Friday, Dec. 09, 1966

Truman's Compote

"They just don't understand," said Novelist Truman Capote, not deigning to identify "they." "This is purely and simply a party for my friends." The trouble was that no one could quite believe that Truman's 540 most intimate friends could be composed of the likes of Averell Harriman and Sammy Davis Jr., Walter Lippmann and Frankie Sinatra, William Baldwin, James Baldwin, Tallulah Bankhead and the Marquis and Marchioness of Dufferin and Ava. Yet the fact is that he possesses an almost endless entree into the world of the great and the glamorous; as he modestly puts it: "I have an awful lot of friends all over the world."

When in London, he puts up with U.S. Ambassador David K. E. Bruce; in Manhattan he lunches at the St. Regis with "Babe" Paley, wife of the CBS board chairman. And when time comes to cruise the Greek isles, he goes shipmate with Gianni and Marella Agnelli, Prince Adolfo Caracciolo and Kay Graham, the peripatetic but serious-minded owner of the Washington Post.

A Mess of Piranhas. Capote's friends are nothing if not loyal--in fact, some of them feel he has changed their lives forever by opening new vistas. When his latest book came out, Kay Graham threw a big party for him in Washington and he promised her last spring, "I'm going to give a party for you because you gave one for me." The place would just have to be the Plaza Hotel, "because it has the only truly beautiful ballroom left in New York." And the decor would be straight out of Cecil Beaton's Ascot scene in My Fair Lady; everyone must come in black and white.

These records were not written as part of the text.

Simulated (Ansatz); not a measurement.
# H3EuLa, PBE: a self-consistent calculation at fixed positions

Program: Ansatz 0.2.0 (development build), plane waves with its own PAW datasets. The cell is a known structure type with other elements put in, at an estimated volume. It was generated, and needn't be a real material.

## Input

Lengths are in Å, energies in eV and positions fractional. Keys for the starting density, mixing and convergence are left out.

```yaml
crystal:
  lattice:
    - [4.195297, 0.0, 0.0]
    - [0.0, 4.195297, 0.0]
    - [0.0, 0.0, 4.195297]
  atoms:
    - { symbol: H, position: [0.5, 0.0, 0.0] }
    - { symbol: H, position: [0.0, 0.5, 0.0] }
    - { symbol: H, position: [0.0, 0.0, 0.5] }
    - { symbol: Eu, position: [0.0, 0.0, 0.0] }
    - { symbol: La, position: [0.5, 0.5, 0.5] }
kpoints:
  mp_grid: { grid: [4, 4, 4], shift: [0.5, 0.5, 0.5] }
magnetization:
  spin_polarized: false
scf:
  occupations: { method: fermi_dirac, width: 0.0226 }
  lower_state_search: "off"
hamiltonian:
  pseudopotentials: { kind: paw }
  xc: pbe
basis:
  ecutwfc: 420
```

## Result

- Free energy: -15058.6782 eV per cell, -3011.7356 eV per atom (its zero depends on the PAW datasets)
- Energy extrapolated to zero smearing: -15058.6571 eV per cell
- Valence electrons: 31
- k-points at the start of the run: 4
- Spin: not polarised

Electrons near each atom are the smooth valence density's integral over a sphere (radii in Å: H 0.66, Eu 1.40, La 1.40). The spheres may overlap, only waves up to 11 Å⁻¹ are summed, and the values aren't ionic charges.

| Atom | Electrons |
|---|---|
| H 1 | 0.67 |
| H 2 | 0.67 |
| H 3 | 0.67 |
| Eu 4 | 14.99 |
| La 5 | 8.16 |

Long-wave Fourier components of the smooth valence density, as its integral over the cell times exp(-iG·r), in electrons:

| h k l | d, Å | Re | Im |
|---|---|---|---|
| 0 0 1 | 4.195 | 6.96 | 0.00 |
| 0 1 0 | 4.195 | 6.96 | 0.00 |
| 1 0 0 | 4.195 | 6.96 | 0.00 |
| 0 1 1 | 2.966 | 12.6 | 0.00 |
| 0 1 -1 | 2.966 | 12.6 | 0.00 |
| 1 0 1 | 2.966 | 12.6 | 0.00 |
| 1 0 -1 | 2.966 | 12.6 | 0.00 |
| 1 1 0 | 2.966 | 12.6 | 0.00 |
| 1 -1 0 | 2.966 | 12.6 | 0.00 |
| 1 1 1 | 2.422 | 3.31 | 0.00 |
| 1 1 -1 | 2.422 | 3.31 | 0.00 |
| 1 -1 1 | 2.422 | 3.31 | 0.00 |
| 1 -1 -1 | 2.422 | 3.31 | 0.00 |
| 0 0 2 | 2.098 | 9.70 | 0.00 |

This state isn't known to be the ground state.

Most fun of all for Capote, who has played at giving fantasy parties since childhood, was to decree that everyone should wear a mask. The whole point of a bal masque, he explained, "is to ask anyone you want to dance and sit wherever you want, and then, when the masks come off at midnight, you can find out who your new chums are, or join your old chums." In October the invitations went off, and suddenly Capote was swamped with pleading messages from those whom he had left out. "I feel like I fell into a whole mess of piranha fish," he moaned to Women's Wear Daily. Supposing someone tried to crash? He would have bouncers to throw them out.

Came the Deluge. For days preceding the party last week, jets from London, Paris, Rome, Washington, Los Angeles and Garden City, Kans., flew in the guests.* All day before the ball, fashionable East Side hairdressers fought off nervous breakdowns, and the 16 hosts and hostesses who had volunteered to give pre-ball dinners simmered on the verge of hysteria. Capote and Kay Graham had a quiet little "bird and bottle" picnic supper in his Plaza suite. As the hour for the party approached, Capote's chums became as anxious as he. Said Mrs. Leland Hayward: "We're so dearly fond of Truman, and we were afraid that with all this publicity, the party might flop."

There was no need to fret. Shortly after 10 p.m., the deluge came. By the droves, masked figures ducked in out of the rain, past the reporters and TV lights in the lobby, pushed their way into elevators, and passed the two check-in tables on their way to greet Truman and Kay at the ballroom door.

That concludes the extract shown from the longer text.